We look at some additional tools that you might find useful when troubleshooting HPC systems.

More Small Tools

Everyday you can find interesting ways to administer HPC systems in Linux. In a previous article, some simple but extremely useful tools were presented that make life easier on HPC systems, including:

  • ldd
  • find
  • ssh and pdsh
  • sshfs
  • vmstat

Of course, you can find other commands that are just as useful and can help tackle system problems.

watch

At some point, you will have to debug an application. It might belong to you or it might belong to another user, but you will be involved. Although debugging can be tedious, you can learn a great deal from it. Lately, one tool I've been using more and more is called watch.

The cool watch tool can greatly help you by just doing something extremely simple: run a command repeatedly and display the output to stdout. For example, assume a user has an application hanging on a node. One of the first things I want to check is the load on the node (i.e., whether it’s very high or very low). Rather than repeatedly typing uptime in a console window as the application executes, I can use watch to do this for me; plus, it will overwrite its previous output so you can observe the system load as it progresses without looking at infinitely scrolling terminal output.

For a quick example, the simple command

$ watch -n 1 uptime

tells watch to run a command (uptime) every second (-n 1). It will continue to run this command forever unless you interrupt it or kill it. You can change the time interval to whatever you want, keeping in mind that the command being executed could affect system performance.

Although it’s not particularly exciting, Figure 1 shows a screen capture from my laptop running this command.

Figure 1: Output from the “watch -n 1 uptime” command.

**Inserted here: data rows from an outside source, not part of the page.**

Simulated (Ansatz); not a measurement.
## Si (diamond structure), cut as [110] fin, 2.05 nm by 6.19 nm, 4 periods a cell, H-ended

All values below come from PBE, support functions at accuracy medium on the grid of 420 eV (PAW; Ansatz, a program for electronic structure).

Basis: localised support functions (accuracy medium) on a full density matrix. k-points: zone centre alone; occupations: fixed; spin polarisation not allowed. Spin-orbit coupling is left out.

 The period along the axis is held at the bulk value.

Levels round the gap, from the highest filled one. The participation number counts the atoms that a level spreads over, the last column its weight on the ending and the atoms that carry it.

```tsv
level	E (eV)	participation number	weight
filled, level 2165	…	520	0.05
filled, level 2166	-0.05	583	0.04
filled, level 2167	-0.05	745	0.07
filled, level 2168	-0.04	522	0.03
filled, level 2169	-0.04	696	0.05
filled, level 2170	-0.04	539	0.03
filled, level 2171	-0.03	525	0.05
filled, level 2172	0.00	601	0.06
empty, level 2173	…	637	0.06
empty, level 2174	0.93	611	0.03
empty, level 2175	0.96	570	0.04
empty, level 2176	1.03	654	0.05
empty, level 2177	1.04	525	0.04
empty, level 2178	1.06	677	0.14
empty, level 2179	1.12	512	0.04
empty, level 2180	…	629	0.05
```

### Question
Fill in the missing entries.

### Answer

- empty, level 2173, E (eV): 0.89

One useful option to use with watch is -d, which highlights differences between iterations (Figure 2). This option gives you a wonderful way to view the output of time-varying commands like uptime.

Figure 2: Output from the “watch -n 1 -d uptime” command.

You can see the changes that have been highlighted (I'm not using a color terminal, so they show up as characters with a black background). Notice that the time has changed as well as the first two loads.

One bit of advice around using watch is to be careful about passing complicated commands or scripts. By default, watch passes the command using sh -c; therefore, you might have to put the command in quotes to make sure it is passed correctly.

You can use watch in conjunction with all kinds of commands. Personally, I use it with uptime to get a feel for what’s happening on a particular node in regard to load. I do this after a node has been rebooted to make sure it’s behaving correctly. I also use watch with nvidia-smi on a GPU-equipped node, because it allows me to look at the load and the temperature on the GPU(s) and is great way to tell whether the application is using GPUs.

One thing I have never tried is using watch in conjunction with the pdsh command. I would definitely use a longer time interval than one second, because it can sometimes take a bit of time to gather all the data from the cluster. However, because pdsh doesn't guarantee that it will return the output in a certain order, I think the output will be jumbled from interval to interval. If anyone tries this, be sure to post a note somewhere. Perhaps you know of a pdsh-like tool that guarantees the output in some order?

An absolute killer use of watch to use it with tmux, a terminal multiplexer, on a node, which means you can take a terminal window and break it into several panes within the same terminal. If you are on a node writing code or watching code execute, you can create another pane and use watch to track the load on the node or the GPU usage and temperatures, which is a great way to tell whether the code is using the GPUs and when. If you use the command line, tmux and watch should be a part of your everyday kit.

whereis and which

The $PATH variable in Linux and *nix tells you the directories or paths that the OS will use when looking for a command. If you run the command voodoo and the result is an error message like can’t find voodoo, but you know it is installed on your system, you might have a $PATH problem.

You can look at your $PATH variable with the env command, but I like to use the simple whereis command, which tells you whether a command is in $PATH and where it is located. For example, look for perl (Figure 3). Notice that the output tells you where the man pages are located, as well as the binary.

Figure 3: Output from the “whereis” command.

Think about a situation in which your $PATH is munged, and all of a sudden, you can't run simple commands. An easy way to find out what the problem is, is to use whereis. If the command is not in your $PATH, you can now use find to locate it – if it’s on the system.

Another useful command is which, which is very helpful for determining what version of a command will be run when executed. For example, assume you have more than one GCC compiler on your system. How do you know which one will be used? The simple way is to use which, as shown in Figure 4.

Figure 4: Output from the “which” command.

One way I use which quite a bit is when I create new modules for lmod, and on more than one occasion, I have damaged my $PATH so that the command for which I'm trying to write a module isn't in $PATH variable. Therefore, I know I managed to munge something in the module.

I promise you that if you are a system administrator for any kind of *nix system, HPC or otherwise, at some point, whereis and which are going to help you solve a problem. My favorite war story is about a user who managed to erase their $PATH completely on a cluster and could do nothing. They panicked pretty quickly before we were able to find the problem in a timely manner. (The problem was in the user’s .bashrc file, where they had basically erased their $PATH in an attempt to add a new path.)